That being said, there are semantic differences between the two. The most important one being that, as long as your program is free of undefined behavior, the overload that takes a reference is guaranteed to get a reference to a valid, live object. The pointer overload isn’t.
Also assigning to s
in these two examples has completely different meanings. It would replace the pointer in the first function (i.e. whatever it pointed to remains unchanged, but becomes unreachable from within that function; caller unaffected by the assignment).
In the second, it would call the appropriate assignment operator en the object passed in (effect visible from the caller).

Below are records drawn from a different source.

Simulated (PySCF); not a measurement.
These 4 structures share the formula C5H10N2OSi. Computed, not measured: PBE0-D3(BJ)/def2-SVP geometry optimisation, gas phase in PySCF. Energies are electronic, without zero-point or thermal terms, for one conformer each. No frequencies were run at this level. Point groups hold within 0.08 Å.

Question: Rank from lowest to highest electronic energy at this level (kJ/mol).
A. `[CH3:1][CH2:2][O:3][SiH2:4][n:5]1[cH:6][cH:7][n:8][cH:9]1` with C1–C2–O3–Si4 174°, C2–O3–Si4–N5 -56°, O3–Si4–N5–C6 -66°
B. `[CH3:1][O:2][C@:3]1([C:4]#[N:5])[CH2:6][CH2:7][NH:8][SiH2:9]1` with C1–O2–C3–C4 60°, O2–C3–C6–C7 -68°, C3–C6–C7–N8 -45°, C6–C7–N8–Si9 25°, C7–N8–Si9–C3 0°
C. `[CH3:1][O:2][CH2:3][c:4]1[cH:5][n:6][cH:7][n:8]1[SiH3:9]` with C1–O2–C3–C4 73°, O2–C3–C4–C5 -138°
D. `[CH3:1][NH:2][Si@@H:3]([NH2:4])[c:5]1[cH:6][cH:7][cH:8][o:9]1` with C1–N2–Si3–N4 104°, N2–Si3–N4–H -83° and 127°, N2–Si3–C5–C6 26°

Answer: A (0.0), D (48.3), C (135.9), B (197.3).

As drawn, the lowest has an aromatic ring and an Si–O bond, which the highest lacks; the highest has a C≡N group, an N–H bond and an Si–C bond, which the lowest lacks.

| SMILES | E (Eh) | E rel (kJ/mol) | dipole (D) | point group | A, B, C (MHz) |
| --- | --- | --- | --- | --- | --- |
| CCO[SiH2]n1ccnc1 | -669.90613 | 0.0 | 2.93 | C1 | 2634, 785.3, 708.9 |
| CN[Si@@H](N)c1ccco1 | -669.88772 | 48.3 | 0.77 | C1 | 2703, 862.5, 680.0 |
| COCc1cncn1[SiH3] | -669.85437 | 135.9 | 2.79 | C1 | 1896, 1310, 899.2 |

So your choice shouldn’t be made on a potential performance difference (there will generally be none), but on semantics. What you need the function to be able to do, and how you should be able to call it, will dictate what overload(s) you need to provide.
4
The main semantic differerence between int*
and int&
is that the former allows passing of NULL
or uninitialized values, and the latter does not. So the implementation of a function using pointers should look like this:
void sth(int* a)
{
if(a==NULL)
{
// handle NULL case
}
else
{
// do something with *a
}
}
When using references, you can omit that special NULL handling within the function.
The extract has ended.